Cobra Starship is calling it quits.
Frontman Gabe Saporta broke the news today (Nov. 10) that following ten years, four albums, and a pair of top 10 singles on the Billboard Hot 100, the pop-rock group is no more.
The last we heard from Cobra Starship was a single called “Never Been In Love” featuring Icona Pop, which dropped in Aug. 25, and was pretty darn catchy. It appeared the band was ready to kick off another album cycle, but in the end, 2011’s Night Shades will be their closing statement.
Billboard spoke with Saporta, who plans to remain in the music industry, shifting into more of a managerial role. “When I started making music, it really kind of saved me,” he says. “I was a really troubled kid. In 15 years of making music, I’ve dealt with a lot of that and I’ve become much happier.”
Here’s our Q&A with Saporta, followed by the band’s official closing statement:
The last time we spoke it was about your new single with Icona Pop. How come you chose to end things?
I have so much music. I have a hard drive full of amazing music. Every time I’ve gone into an album, I’ve been like, “This is going to be my last album.” I have this thing in my personality, maybe to a fault, of wanting to, creatively, do whatever I want to do… Even when something gives you freedom, it can be so all-encompassing it takes away your freedom. I love new challenges. I love starting things from scratch. I’ve been able to do everything I’ve wanted to do as an artist. I’m definitely ready for some new challenges.
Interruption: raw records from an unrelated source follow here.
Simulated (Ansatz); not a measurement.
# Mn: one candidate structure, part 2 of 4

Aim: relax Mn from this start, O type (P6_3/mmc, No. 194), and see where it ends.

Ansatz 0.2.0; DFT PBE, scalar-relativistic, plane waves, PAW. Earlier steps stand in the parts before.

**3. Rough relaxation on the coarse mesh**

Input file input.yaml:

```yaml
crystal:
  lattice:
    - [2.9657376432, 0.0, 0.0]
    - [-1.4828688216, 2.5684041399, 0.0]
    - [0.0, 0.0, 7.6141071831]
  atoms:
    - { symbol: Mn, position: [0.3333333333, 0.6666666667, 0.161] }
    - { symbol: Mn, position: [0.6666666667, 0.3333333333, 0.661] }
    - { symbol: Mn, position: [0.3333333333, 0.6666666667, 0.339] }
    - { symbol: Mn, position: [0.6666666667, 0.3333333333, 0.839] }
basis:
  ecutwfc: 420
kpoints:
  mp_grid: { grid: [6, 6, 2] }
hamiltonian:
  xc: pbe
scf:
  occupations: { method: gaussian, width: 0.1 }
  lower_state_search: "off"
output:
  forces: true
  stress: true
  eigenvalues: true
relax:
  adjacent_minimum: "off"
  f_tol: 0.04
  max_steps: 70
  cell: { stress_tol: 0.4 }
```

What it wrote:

Is there any chance you’ll release some of that music on your hard drive or go on a farewell tour?
I’m not opposed to doing farewell shows, but for me right now, we don’t want to release anything that we just had, and have it be half-assed… For me it’s like, do it one hundred percent, or don’t do it.
What made you want to hop to the business side?
In the early days of Midtown, we got into a really bad contract dispute and couldn’t release anything. So I was just like, I’m going to manage bands and learn from the inside. I managed this band Armor For Sleep. When Midtown got out of its contract, I met Crush, which was the management for Cobra and at the end of Midtown, too. The reason we went with Crush was because they took my assistant and they took Armor For Sleep. I couldn’t do [Cobra Starship and management] at once, but I still loved the business.
Do you have specific artists in mind that you’re working with?
Our plan is to launch in the new year… A couple things just fell in my lap recently, so in a couple months when everything is settled properly, we’ll start working on that.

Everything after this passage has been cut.